The Open University represented an important advance. However, it should not be overlooked that most of its first entrants were “middle-class”, a reflection of the fact that many working-class school leavers lacked the educational basis for further study. Quite apart from this, the cost of study exceeded the financial means of many workers.

Looking back at the development of higher education in the 1960s, three issues stand out: the widening of access to study, new approaches to courses, and changes in the structure and organisation of higher education. Let us consider these in more detail:

1) In the course of the 1960s, the percentage of the age group gaining access to higher education more than doubled. In full-time studies the proportion reached about 15%, but, including part-time students, about every third school leaver or holder of an ordinary vocational qualification started some form of course in 1970-half of them for a degree.
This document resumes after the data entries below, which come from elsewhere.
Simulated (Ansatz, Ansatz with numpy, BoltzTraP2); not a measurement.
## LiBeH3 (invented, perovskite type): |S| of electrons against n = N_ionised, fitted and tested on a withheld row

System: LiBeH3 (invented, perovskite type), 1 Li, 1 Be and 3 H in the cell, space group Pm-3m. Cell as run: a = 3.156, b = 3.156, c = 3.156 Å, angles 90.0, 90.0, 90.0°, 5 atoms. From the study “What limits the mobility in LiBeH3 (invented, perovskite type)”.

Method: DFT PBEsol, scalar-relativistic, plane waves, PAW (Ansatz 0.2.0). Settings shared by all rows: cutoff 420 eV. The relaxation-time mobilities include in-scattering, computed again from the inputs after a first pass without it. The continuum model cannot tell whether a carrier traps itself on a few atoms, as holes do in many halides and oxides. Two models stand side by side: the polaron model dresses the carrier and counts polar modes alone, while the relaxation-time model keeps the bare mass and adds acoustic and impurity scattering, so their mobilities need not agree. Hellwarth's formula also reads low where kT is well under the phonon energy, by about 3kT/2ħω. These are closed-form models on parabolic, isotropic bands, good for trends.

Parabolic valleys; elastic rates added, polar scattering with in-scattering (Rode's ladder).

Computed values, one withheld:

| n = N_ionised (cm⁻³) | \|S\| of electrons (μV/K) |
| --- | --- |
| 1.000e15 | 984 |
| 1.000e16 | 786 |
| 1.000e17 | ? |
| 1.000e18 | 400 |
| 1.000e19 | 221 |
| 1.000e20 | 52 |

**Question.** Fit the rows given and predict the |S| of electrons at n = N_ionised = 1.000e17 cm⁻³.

And yet, though numbers increased, discrimination against the working class, and also against women, remained. The proportion of university entrants from the working class stayed virtually unchanged at the 25% prevailing since before the second world war. This represented less than 5% of working-class youth of that age group. The proportion of women students in higher education increased gradually to a third by 1970, but was unevenly distributed, most being in teacher training and very few in technological subject. All this showed the limits of the Labor government’s program: It was still mainly the “middle class” that gained from advances achieved in higher education.

2) The 1960s also saw some important new approaches to courses. Many university students still studied one or two highly specialised subjects for three or four years (in some subjects longer) to obtain a degree, mainly the Bachelor of Art (BA) or of Sciences (BSc). Most degrees were awarded “ with Honors”, while broader courses (two or three subjects leading to a “general” or “ordinary” degree) had a lower standing. A few students carried on with postgraduate studies, usually for the degree of Master or Doctor demanding a dissertation.

These university courses, though pro viding sound knowledge and general academic skills, fell short of requirements in a number of fields, especially for industry, and in some cases the new polytechnic degree courses came to be preferred.

Extending initiatives already seen in the technological universities, polytechnics offered courses with a broad base, often integrating subjects. Advances were made in combining theoretical knowledge with practical training, and “sandwich courses” (periods of study alternating with periods of work in industry or office) became especially popular. Moreover, high standards were guaranteed from the start by the fact that polytechnics had to submit detailed programs for every course to the CNAA. This council examined the syllabus, the teaching staff and the general conditions in each case, and often made rigorous demands before approving a course. This contrasted with the situation common at universities, where academic standards tended to vary and subjects were sometimes taught without binding syllabuses.

The new approach in polytechnics was accompanied by controversy. There was strong pressure from central and local government and employers, this being evident in the involvement of business interests in sandwich courses and in the demands put by the monopolies to the CNAA. At the same time, some success was achieved by the teachers’ union and student organisation in gaining staff and student representation on management bodies of polytechnics, and participation in course development.

At this point we should consider the question of ‘academic freedom’. This is a cherished ideal of university life, allowing opinions ranging from Marxist to reactionary all to be broadly tolerated within a pluralist framework. The concept is misleading, because it functions in the context of an all-pervasive bourgeois ideology, and because, by permitting each university academic to teach broadly as he wishes, it in practice evades the fighting out of ideas. In polytechnics, at the time they were established, conflicts between progressive ideas and traditional bourgeois thinking were brought out more into the open. New courses had to be worked out collectively and defended before the national body, the CNAA, and this produced syllabuses to which all teachers involved were committed.

What this achieved at polytechnics should not of course be exaggerated. There was both advance and compromise, an example of the latter being “European Studies” (combining the study of the literature, history and economy of several countries). Objectives here tended to be confused, and there was mostly a bias towards Western Europe.